This technology enables compact, small form factor (SFF) enclosures integrated within or behind the antenna array to hold the RFSoC devices and the RF circuitry for converting RFSoC L-Band signals to and from higher frequency antenna signals. Inside the RFSoC, digitized samples from the data converters connect directly to the FPGA fabric, drastically reducing latency compared to external discrete devices with serial JESD204 interfaces. DSP functions within the FPGA can locally apply the required phase shifts to the elements for beam steering receive and transmit signals and handling signal acquisition, triggering, waveform generation, time stamping and digital up- and down-conversion. These real-time front-end operations significantly offload back-end processing tasks.

Sensitive RF circuitry and data converters are now inside the SFF enclosure, eliminating the need for long analog RF cables with their many disadvantages. Instead, digitized payload signals are connected to the host system using gigabit serial links, a popular trend for embedded system interconnections. The RFSoC supports this architecture by providing two 100 GbE interface engines, each with four, full-duplex 25 Gbaud lanes. By equipping each subsystem with optical transceivers, multi-mode fiber-optical cables can deliver data at 24 Gbps across distances up to 100 m. These links are not only lighter, smaller and less expensive than RF cables, they are impervious to electromagnetic interference and maintain full signal integrity.

Because the RFSoC is a complete software radio subsystem on a chip, it opens many EW uses impractical with earlier technology. These include stand-alone SFF systems (see Figure 3) for monitoring stations, troop protection, agile countermeasures, fire control systems and smart munitions.

SOSA™ AND EW

Figure 3

Figure 3 A ruggedized RFSoC enclosure for mounting directly behind a phased array EW antenna delivers digitized signals across dual 100 GbE optical interfaces using the VITA-49 data protocol.

Figure 4

Figure 4 An RFSoC SOSA aligned 3U OpenVPX plug-in card has 20 VITA 67.3 backplane RF coaxial connectors and two 100 GbE optical I/O ferrules.
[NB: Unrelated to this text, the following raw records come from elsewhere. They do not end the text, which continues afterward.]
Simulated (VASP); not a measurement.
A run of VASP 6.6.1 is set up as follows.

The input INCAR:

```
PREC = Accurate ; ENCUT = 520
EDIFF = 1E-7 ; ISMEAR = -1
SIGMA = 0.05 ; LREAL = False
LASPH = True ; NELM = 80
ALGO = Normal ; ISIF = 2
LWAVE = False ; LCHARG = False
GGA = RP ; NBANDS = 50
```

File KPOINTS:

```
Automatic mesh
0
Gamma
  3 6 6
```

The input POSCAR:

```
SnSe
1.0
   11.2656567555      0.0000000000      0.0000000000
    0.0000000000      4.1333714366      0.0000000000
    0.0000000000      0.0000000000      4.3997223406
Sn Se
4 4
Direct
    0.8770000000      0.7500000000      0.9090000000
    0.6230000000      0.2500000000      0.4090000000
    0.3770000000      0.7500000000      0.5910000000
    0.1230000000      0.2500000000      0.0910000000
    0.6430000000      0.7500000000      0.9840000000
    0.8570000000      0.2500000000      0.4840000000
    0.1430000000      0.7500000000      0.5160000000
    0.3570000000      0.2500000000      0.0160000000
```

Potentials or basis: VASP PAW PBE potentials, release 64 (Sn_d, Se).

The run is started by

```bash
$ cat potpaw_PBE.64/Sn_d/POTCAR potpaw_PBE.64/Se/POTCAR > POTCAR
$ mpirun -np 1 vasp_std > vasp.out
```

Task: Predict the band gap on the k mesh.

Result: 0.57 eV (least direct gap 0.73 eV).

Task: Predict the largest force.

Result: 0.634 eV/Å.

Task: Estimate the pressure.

The Open Group Sensor Open Systems Architecture (SOSA) Consortium released its long-awaited SOSA Technical Standard 1.0 in September 2021, defining the SOSA Reference Architecture. To comply with the Department of Defense (DoD) mandate for use of open systems architecture, its rules describe a limited set of well-defined open standard designs to be used in embedded defense systems. Drawing heavily on VITA standards, including OpenVPX, SOSA’s benefits include easier insertion of new technology, faster reaction to new defense threats and requirements, improved interoperability across vendors, longer lifecycle and lower cost for acquisition and maintenance.

With so many existing EW platforms in need of upgrades and a growing need for new, more capable EW systems, adopting SOSA is an obvious solution. SOSA specifies a subset of OpenVPX slots and module profiles for both 3U and 6U VPX, defining backplane pins for data, control and expansion planes to promote vendor interoperability. Most traffic flows across these planes use Gigabit Ethernet at rates of 1, 10, 40 and 100 Gbps, all popular standards widely used in commercial enterprise markets.

Another significant SOSA requirement is that all analog and digital I/O must flow through backplane connectors instead of the front panel, intended to simplify maintenance and improve reliability. This has a major impact on EW because of the high number of antenna signals required for phased array designs. Foreseeing this dilemma, engineers in VITA developed some remarkable new backplane connectors to handle devices like the RFSoC on SOSA plug-in cards with eight analog inputs, eight analog outputs and four clock and timing signals.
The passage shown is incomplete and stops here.